As an action film, Hitman works fairly well. From the perspective of someone who loved the games, it doesn't, as we despair that Agent 47 engages in shoot outs rather than use stealth. And herein lies the rub: gamers dismiss the film as crap because it’s not like the source material, everyone else has no emotional connection with the characters. No matter – as long as video games are making money, there will always be some lazy arse in the film industry with no decent original ideas who’ll snap up the rights. But wither the Metal Gear game?

From the opposite angle, the film-to-game route is nearly as old as video games themselves. Indeed, when I got my first computer, a much-beloved Sinclair +2 (128k of memory!), it came with a bundle of games called “Screen Heroes”, which was actually mainly dubious versions of TV shows: Miami Vice, Street Hawk and Knight Rider, I recall. But alongside the legendary Daley Thompson’s Super Test and the most baffling game of all time, Frankie Goes to Hollywood, was an incredibly average fighting game built around the-then contemporary Highlander film.

Mercifully, the limits of technology spared us the paradox of a Frenchman playing a Scotsman and a Scotsman playing a Spaniard and instead offered the chance to shuffle around in 2D trying to cut some guy’s head off. But this and others like it set the tone of buying up the license to a current hit film and slapping any old tosh out to try and cash in. One somewhat desperate example was a game for Moore-era Bond flick The Spy Who Loved Me being put out over a decade after the fact. Maybe the rights were going for 20p and they needed a title for a mediocre shooter.

Around the end of the last decade, games seemed to be trying with all they had to actually be something they weren't. The term “interactive movie” was bandied around like Billy-o and the Wing Commander series (itself turned into a wretched film) was a forerunner to this. Entering the world in the early 90s, it gave us very enjoyable space shooters with (for the time) a strong storyline and characters. The first two instalments rank up there with some of the best gaming experiences I've had, and then number III came along. Mark Hammill, Malcolm McDowell, John Rhys-Davies and Thomas F Wilson (Biff to you) stood in front of a load of blue screen and tried to keep straight faces, seemingly swallowing up the entire budget in the process, judging by the quality of the actual parts where you had something to do.

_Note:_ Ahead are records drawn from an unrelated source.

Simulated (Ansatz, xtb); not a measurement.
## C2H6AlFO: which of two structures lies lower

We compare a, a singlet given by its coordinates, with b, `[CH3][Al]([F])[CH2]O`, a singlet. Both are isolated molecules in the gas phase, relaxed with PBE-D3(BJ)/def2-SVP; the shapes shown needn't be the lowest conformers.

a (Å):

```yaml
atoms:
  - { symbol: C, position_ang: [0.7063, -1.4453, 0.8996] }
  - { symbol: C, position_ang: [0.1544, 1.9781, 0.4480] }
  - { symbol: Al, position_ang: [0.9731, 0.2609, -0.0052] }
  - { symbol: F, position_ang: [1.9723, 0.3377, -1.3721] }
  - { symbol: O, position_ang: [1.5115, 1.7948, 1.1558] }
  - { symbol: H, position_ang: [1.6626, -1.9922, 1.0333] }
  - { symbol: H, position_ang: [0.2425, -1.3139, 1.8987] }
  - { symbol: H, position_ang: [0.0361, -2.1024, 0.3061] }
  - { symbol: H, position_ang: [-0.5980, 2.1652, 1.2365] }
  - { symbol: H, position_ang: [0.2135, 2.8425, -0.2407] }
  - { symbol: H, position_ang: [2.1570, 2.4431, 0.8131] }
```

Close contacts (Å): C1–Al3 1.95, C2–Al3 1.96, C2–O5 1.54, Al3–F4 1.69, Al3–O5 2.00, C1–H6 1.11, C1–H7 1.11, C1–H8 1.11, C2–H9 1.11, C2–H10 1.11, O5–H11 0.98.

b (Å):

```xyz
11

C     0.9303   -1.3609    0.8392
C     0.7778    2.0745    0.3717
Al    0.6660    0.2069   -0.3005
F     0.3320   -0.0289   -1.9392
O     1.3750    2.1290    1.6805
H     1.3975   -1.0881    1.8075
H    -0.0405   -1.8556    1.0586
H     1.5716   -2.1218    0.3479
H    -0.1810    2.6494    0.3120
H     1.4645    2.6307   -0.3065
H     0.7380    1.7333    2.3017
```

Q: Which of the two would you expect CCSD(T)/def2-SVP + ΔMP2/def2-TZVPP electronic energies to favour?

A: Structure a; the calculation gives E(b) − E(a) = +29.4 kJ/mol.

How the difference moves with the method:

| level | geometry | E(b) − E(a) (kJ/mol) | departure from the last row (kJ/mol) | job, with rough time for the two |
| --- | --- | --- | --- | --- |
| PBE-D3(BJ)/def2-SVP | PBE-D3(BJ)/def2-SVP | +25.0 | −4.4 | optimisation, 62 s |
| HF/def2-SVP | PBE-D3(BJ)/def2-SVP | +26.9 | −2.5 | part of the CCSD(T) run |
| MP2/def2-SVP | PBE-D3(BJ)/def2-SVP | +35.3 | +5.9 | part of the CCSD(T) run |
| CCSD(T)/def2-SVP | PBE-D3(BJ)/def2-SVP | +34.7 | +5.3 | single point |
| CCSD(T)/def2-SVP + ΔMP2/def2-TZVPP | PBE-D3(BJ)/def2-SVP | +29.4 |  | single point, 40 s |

Thankfully, we seem to have dropped that particular craze and settled instead for just using the voices of famous thespians, which seems to be a better way of working. Though the technology used in LA Noire, where the actor’s facial movements are recorded may yet have some legs, even if the expressions used by someone who is lying don’t need the skills of Derren Brown to work out. More on that title when I complete it.

To conclude: games are games, films are films, and let’s not try to get them all mixed up. Hollywood, use your noggins and come up with new concepts. That said, I happen to know of one obscure game from the early 90s that I reckon could make for a great film. If any big shot producers want to throw me fifty grand, I reckon I could knock out a script in a couple of months…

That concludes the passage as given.